Part two – Mr. Joseph’s classroom
I was enjoying the tag ‘Master of English’ in the class and days went on happily for me, but my father’s quench to teach English had not finished yet. After the exam of seventh standard, he arranged an English tuition for me in summer vacation. Name of the tutor was Mr. Joseph Mathews; he was the teacher in famous English medium missionary convent school of our town. He was a Malayalam person and usually come to my father for repairing his car and bike. Initially, I didn’t like the idea of English coaching; first reason, I felt that I am the master in English and there is no need of any tuition as per my curriculum; second Mr. Joseph lived in posh colony of our town and I need to walk three kilometers daily to reach his home for tuition; last but not least reason, it was vacation time and all my friends were spending their days away from school and study, in just fun and play, so I preferred to joined them instead spoiling even an hour of happy period in English coaching. My father was not bothered about my first and third reason but he solved my second worry. He gave me his bicycle to go tuition. It was a traditional old black ‘Atlas’ cycle. I was able to ride it; however my feet were not reached completely on ground after sitting on seat of bi-cycle. So, this way I started to go tuition against my wishes due to my father’s strict order.
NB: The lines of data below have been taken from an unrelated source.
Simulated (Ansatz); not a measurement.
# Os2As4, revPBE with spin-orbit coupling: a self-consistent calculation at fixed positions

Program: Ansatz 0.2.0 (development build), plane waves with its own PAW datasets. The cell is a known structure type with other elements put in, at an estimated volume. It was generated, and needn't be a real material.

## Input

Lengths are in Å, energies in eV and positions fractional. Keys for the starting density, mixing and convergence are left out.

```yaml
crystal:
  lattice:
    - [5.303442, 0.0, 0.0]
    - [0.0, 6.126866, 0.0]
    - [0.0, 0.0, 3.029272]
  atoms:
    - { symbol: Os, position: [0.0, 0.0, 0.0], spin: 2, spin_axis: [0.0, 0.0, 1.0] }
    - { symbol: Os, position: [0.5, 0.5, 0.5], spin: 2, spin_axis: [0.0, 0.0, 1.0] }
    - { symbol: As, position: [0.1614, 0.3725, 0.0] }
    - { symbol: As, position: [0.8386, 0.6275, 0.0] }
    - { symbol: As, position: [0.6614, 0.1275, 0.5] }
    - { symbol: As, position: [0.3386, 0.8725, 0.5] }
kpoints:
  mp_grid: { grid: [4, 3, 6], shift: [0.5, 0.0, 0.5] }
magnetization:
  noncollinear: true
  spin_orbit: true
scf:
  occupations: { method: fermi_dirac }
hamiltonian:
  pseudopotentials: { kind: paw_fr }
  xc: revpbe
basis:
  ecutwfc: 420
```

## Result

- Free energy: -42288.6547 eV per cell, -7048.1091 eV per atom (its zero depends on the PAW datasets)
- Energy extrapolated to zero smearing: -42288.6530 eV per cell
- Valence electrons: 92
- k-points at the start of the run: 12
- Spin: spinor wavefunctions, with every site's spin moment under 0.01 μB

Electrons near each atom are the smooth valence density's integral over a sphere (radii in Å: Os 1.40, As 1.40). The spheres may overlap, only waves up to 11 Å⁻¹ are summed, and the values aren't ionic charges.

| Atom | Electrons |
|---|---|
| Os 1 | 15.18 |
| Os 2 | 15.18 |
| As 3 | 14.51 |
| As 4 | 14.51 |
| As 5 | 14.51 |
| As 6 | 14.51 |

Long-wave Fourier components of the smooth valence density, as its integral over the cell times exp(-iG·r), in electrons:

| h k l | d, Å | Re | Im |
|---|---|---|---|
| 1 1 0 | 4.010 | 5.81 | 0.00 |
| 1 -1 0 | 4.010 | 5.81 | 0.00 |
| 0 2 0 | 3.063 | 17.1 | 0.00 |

There were total fourteen folks came in Mr. Joseph’s English coaching class including me. Apart from me, all were from English medium convent school, the same in which Mr. Joseph taught. I felt very awkward at Mr. Joseph’s classroom as all folks were very well acquitted with each other there. Everyone talked in fluent English except me; everyone wear designer wear and came on stylish ranger cycle there except me. These things felt me inferior among them. I usually sit alone and silent in a corner of class room. I never tried to make friendship with others and other folks never showed interest in talking with me. Joseph sir tried to talk me in English but I was not able to understand him completely. Sometimes I never knew the meaning of complete sentence spoke by him and sometime I was not able to understand due to his Malyalam accent. Later on sir started to talk me in Hindi. Hindi sentences looked very funny in his Malyalam accent. Everyone in the class room smiled when he spoke to me in Hindi. Many times people make fun of our conversation in Hindi, after the class. Due to such things, I exhibited silent, shy, lonely and hesitant behavior there.
I was not able to speak in English like others there, but it’s not the thing that I never understood the English sentence spoke by them. Usually when those guys talked with each other, I fully understood what they were talking about, irrespective of the thing that I didn’t know the meaning of each and every word they used. It’s Mr. Joseph’s accent that was creating problem for me. Even sometimes I understood what sir told me but I never replied in English due to my shy and inferiority feeling. This tuition didn’t help me in speaking, but it did great help me to learn English grammar and vocabulary. Sir taught me deeply about Basic English grammar like article, noun, pronoun, verb, sentence structure that those English medium students had already learnt in primary classes. These indeed help me a lot to improve my reading and writing skills.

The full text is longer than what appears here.